By James Carthew, for Trustnet, 31 October 2024:
You could argue that investing in infrastructure is boring. Long-term contracts, predictable cash flows, must-have assets, availability rather than demand-linked revenues, inflation-linked income and counterparties with strong credit ratings ought to make for ‘sleep at night’ investments.
For many years, the ratings on listed infrastructure funds reflected these characteristics. That all changed in 2022 as interest rates started to rise. Money was diverted into cash deposits and bonds. Selling pressure allowed discounts to open up, that left some investors disillusioned, which compounded the problem.
Today, even though rates are coming back down again, every London-listed infrastructure fund is trading on a discount. However, the security of income from these funds was not really in doubt. Trusts kept hiking dividends and now they all trade on attractive dividend yields.

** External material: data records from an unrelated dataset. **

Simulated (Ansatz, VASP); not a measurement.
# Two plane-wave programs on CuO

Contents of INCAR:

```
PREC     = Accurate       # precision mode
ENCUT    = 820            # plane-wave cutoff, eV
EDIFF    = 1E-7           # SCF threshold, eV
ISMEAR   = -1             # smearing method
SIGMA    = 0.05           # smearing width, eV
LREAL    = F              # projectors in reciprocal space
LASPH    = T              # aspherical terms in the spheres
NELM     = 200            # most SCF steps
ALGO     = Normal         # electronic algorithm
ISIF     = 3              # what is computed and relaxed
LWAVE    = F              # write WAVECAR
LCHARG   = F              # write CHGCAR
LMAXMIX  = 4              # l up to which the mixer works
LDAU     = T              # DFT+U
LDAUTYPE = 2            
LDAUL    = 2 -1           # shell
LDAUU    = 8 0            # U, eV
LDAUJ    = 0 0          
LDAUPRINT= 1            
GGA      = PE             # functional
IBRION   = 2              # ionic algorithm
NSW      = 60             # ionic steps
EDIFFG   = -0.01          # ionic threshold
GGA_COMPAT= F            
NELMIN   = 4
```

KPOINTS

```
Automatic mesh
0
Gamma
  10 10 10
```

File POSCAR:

While all of these funds look too cheap to my eyes, one rating appears particularly anomalous – that of GCP Infrastructure, a £700m market cap investment company. Managed by Phil Kent and Max Gilbert, supported by an experienced team at Gravis, the company invests across a range of different infrastructure sectors, although its focus has shifted more towards renewable energy infrastructure over the last few years, which gives it strong environmental, social and governance (ESG) credentials.
The main difference between GCP Infrastructure and the bulk of its peers is that it structures its investments as loans. That means they are protected by a ‘cushion’ of equity that takes the first hit if anything goes wrong. However, that margin of safety is not reflected in its rating.
Barring Digital 9 Infrastructure (which took a number of wrong turns and is now in wind up mode), GCP Infrastructure’s shares trade on the widest discount (currently almost 30%) and the highest yield (9.2%) within its infrastructure subsector.
My belief is that the company was particularly badly affected by selling pressure related to the cost disclosure problems that have plagued the investment company sector but, fortunately, are now being addressed.
In an effort to remedy its discount, the board of GCP Infrastructure launched a capital recycling programme in 2023. The ambition was to release £150m (roughly 15% of the portfolio) to rebalance sector exposures, apply funds towards a material reduction in the revolving credit facility and support the return of at least £50m in capital to shareholders before the end of 2024.